Keith Moore (born 12 October 1960) is the author and co-author of several IETF RFCs related to the MIME and SMTP protocols for electronic mail, among others:
RFC 1870, defining a mechanism to allow SMTP clients and servers to avoid transferring messages so large that they will be rejected;
RFC 2017, defining a (rarely implemented) means to allow MIME messages to contain attachments whose actual contents are referenced by a URL;
RFC 2047 amended by RFC 2231, defining a mechanism to allow non-ASCII characters to be encoded in text portions of a message header (but not in email addresses);
RFC 3464 obsoleting RFC 1894, which together define a standard mechanism for reporting of delivery failures or successes in Internet email,
RFC 3834, standards for processes that automatically respond to electronic mail; and
RFC 8314, recommending the use of TLS for email submission and access, and the deprecation of cleartext versions of the protocols used for those purposes.[1]

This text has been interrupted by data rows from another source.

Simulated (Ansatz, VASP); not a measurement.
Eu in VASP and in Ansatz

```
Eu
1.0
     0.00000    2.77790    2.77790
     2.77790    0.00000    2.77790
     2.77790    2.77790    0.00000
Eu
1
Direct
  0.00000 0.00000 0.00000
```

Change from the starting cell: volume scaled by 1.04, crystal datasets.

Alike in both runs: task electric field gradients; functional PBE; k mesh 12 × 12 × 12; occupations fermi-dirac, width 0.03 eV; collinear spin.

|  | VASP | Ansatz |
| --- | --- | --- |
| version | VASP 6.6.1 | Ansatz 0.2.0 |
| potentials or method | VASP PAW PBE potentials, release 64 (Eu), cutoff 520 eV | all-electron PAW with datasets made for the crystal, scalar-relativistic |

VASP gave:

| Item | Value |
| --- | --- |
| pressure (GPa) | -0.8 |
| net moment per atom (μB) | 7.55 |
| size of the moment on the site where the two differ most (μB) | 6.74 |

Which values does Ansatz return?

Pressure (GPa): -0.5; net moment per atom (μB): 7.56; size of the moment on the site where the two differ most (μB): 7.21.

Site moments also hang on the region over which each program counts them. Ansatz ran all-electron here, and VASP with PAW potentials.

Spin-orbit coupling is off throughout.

He has also written or co-written RFCs on other topics, including
RFC 2964, Use of HTTP State Management (recommending constraints on the use of "cookies" to address privacy concerns);
RFC 3205, On the use of HTTP as a Substrate (discussing the use of HTTP as a layer underneath other protocols); and
RFC 3056, describing the 6to4 mechanism for tunneling IPv6 packets over an IPv4 network.